Question: An employee has asked our company to consider adding an adoption assistance benefit. We know there's already a federal tax credit that individuals can claim for adoption expenses — and we're a small company with a tight benefits budget. Does it make sense for us to offer an adoption assistance plan of our own?
Answer: The Internal Revenue Code does have a generous tax credit for qualified adoption expenses. For 2017, the maximum credit is $13,570 — for adoption of special needs children — or for other adoptions, equal to qualified adoption expenses, the same as the maximum nontaxable reimbursement by an employer's qualified adoption assistance program. And if an employer has an adoption assistance benefit, employees will be able to choose whether to take the tax credit for a qualified expense or submit that expense to the employer-provided program for reimbursement. (Employees may take full advantage of both the tax credit and the tax exclusion for employer reimbursements — just not for the same expenses.) In 2016 the credit for adoptions in general was $13,460.

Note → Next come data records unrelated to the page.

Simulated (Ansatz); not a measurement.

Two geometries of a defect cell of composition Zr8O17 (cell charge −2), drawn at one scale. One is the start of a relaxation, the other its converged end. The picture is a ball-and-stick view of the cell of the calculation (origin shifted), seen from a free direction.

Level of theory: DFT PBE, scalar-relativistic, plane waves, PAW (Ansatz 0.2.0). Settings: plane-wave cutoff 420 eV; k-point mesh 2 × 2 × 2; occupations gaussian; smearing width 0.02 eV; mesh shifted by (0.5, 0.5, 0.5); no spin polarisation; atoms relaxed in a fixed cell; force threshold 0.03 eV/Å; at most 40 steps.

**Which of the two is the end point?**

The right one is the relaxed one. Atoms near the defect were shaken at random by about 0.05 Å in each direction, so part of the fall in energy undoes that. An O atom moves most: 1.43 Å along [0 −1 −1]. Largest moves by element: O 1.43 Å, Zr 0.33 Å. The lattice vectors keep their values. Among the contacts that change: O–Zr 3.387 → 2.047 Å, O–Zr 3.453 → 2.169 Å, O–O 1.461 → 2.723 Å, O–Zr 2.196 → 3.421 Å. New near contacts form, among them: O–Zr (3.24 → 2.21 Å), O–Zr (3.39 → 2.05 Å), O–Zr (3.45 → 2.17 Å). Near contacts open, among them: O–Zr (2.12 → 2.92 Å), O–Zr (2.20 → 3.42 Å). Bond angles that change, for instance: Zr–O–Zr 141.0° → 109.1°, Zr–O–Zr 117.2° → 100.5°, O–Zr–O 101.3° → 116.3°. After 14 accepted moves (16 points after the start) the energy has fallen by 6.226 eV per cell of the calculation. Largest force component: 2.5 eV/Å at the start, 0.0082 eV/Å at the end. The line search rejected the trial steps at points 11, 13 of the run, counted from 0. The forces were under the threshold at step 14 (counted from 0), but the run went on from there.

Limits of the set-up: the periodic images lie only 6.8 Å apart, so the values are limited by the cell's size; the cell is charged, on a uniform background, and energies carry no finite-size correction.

Despite the tax credit for individuals, there are still reasons to consider establishing an adoption assistance plan at your company. Here are some points to consider:
- Adoption expenses frequently exceed the maximum tax credit. Many adoptions result in expenses that exceed the maximum tax credit. Employer reimbursements can be used to reduce the burden of those additional expenses.
- Because employer-provided adoption benefits are subject to FICA, most employees will use the tax credit first. For many taxpayers, the tax credit is economically superior to an employer-provided reimbursement because payments under an adoption assistance program are considered wages subject to FICA tax but the adoption tax credit isn't. Consequently, employees who don't have enough expenses to fully utilize both the tax credit and the adoption assistance exclusion will likely exhaust the credit before seeking reimbursement from an adoption assistance program.
- Lower-income employees may be unable to take full advantage of the tax credit. The tax credit is nonrefundable that is, it cannot reduce the federal income tax owed below zero). Thus, the value of the tax credit is limited by the employee's federal income tax liability. While unused credits may be carried forward up to five years, every year the credit is delayed reduces its present value, and after five years, the unused credits expire.
- Employer-provided adoption benefits can help employees' cash flow. Employees may not have sufficient liquid assets to pay adoption expenses. Direct payment or prompt reimbursement by an employer may reduce this burden and lower the overall cost of adoption by eliminating or diminishing employees' need to borrow to cover their costs.
- Adoption assistance plans can provide tax benefits to employees even if the employer pays nothing. While employers commonly contribute to their adoption assistance benefit programs, a qualified adoption assistance program can also provide meaningful financial benefits without any employer contributions (other than the cost of establishing and administering the program).
First, adoption assistance benefits may be offered under a cafeteria plan and paid for entirely with pre-tax salary reductions. (The appeal of pre-tax salary reductions to pay for adoption expenses is somewhat diminished by the irrevocable election, "use-or-lose," and other cafeteria plan requirements.)
Second, the unique rules applicable to special-needs adoptions allow employees to obtain a substantial income tax exclusion if their employer has a qualified adoption assistance program, regardless of how much the employer contributes. If the employer has the right documentation in place, an employee who adopts a special-needs child can take the full maximum tax exclusion ($13,570 in 2017), whether the employer offers a maximum reimbursement of $13,570, some lesser amount (for example, $5,000), or no reimbursement at all. By taking advantage of this opportunity, even employers on very tight budgets can help employees lower their federal income taxes when they adopt children with special needs.